Phosphine oxides

Phosphine oxides are phosphorus compounds with the formula OPX₃. When X = alkyl or aryl, these are organophosphine oxides. Triphenylphosphine oxide is an example. An inorganic phosphine oxide is phosphoryl chloride (POCl₃).^[1] The parent phosphine oxide (H₃PO) remains rare and obscure.

General formula of organophosphine oxides

Structure and bonding

Tertiary phosphine oxides

Principal resonance structures for phosphine oxides

Tertiary phosphine oxides are the most commonly encountered phosphine oxides. With the formula R₃PO, they are tetrahedral compounds. They are usually prepared by oxidation of tertiary phosphines. The P-O bond is short and polar. According to molecular orbital theory, the short P–O bond is attributed to the donation of the lone pair electrons from oxygen p-orbitals to the antibonding phosphorus-carbon bonds.^[2] The nature of the P–O bond was once hotly debated. Some discussions invoked a role for phosphorus-centered d-orbitals in bonding, but this analysis is not supported by computational analyses. In terms of simple Lewis structure, the bond is more accurately represented as a dative bond, as is currently used to depict an amine oxide.^[3][4]
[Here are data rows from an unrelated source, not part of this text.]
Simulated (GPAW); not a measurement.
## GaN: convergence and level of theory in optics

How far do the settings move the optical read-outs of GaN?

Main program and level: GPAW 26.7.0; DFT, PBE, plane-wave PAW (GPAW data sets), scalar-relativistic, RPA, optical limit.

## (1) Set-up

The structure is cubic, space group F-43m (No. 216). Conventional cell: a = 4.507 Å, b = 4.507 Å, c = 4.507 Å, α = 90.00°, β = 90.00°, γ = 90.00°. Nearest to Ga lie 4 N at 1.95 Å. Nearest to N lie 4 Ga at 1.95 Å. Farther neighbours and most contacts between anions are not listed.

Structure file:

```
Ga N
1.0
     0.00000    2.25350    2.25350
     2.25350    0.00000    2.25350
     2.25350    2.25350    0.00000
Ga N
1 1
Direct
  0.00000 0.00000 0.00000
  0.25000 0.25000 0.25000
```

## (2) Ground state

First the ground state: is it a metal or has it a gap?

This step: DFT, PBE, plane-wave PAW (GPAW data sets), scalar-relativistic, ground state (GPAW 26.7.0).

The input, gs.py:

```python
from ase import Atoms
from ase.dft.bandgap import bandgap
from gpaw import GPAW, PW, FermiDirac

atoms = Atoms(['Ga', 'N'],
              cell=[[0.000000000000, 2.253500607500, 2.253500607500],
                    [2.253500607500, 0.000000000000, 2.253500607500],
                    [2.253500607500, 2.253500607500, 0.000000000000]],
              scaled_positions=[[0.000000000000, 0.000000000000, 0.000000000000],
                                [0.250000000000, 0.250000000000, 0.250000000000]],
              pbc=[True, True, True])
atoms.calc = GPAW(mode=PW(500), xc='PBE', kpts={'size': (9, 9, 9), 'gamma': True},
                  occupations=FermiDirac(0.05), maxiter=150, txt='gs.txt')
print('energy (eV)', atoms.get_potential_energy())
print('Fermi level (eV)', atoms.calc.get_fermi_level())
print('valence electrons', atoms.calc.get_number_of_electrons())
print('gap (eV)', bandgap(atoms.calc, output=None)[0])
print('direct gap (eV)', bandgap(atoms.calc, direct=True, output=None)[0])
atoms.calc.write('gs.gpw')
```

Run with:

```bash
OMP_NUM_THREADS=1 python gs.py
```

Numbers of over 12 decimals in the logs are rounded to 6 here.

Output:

Secondary phosphine oxides

Secondary phosphine oxides (SPOs), formally derived from secondary phosphines (R₂PH), are again tetrahedral at phosphorus.^[5] One commercially available example of a secondary phosphine oxide is diphenylphosphine oxide. SPOs are used in the formulation of catalysts for cross coupling reactions.^[6]

Unlike tertiary phosphine oxides, SPOs often undergo further oxidation, which enriches their chemistry:

R₂P(O)H + H₂O₂ → R₂P(O)OH + H₂O

These reactions are preceded by tautomerization to the phosphinous acid (R₂POH):

R₂P(O)H → R₂POH

Primary phosphine oxides

Primary phosphine oxides, formally oxidized derivatives of primary phosphines, are again tetrahedral at phosphorus. With four different substituents (O, OH, H, R) they are chiral. The primary phosphine oxides subject to tautomerization, which leads to racemization, and further oxidation, analogous to the behavior of SPOs. Additionally, primary phosphine oxides are susceptible to disproportionation to the phosphinic acid and the primary phosphine:^[7]

2 RP(O)H₂ → RP(O)(H)OH + RPH₂

2 RP(O)H₂ → RP(O)(H)OH + 2 RPH₂

Syntheses

Phosphine oxide are typically produced by oxidation of organophosphines. The oxygen in air is often sufficiently oxidizing to fully convert trialkylphosphines to their oxides at room temperature:

R₃P + 1/2 O₂ → R₃PO

This conversion is usually undesirable. In order to suppress this reaction, air-free techniques are often employed when handling say, trimethylphosphine.

Less basic phosphines, such as methyldiphenylphosphine are converted to their oxides with hydrogen peroxide:^[8]

PMePh₂ + H₂O₂ → OPMePh₂ + H₂O

Phosphine oxides are generated as a by-product of the Wittig reaction:

R₃PCR'₂ + R"₂CO → R₃PO + R'₂C=CR"₂

Another albeit unconventional route to phosphine oxides is the thermolysis of phosphonium hydroxides:

[PPh₄]Cl + NaOH → Ph₃PO + NaCl + PhH

The hydrolysis of phosphorus(V) dihalides also affords the oxide:^[9]

R₃PCl₂ + H₂O → R₃PO + 2 HCl

A special nonoxidative route is applicable secondary phosphine oxides, which arise by the hydrolysis of the chlorophosphine. An example is the hydrolysis of chlorodiphenylphosphine to give diphenylphosphine oxide:

Ph₂PCl + H₂O → Ph₂P(O)H + HCl

Reactions

Transition metal complexes of phosphine oxides are numerous.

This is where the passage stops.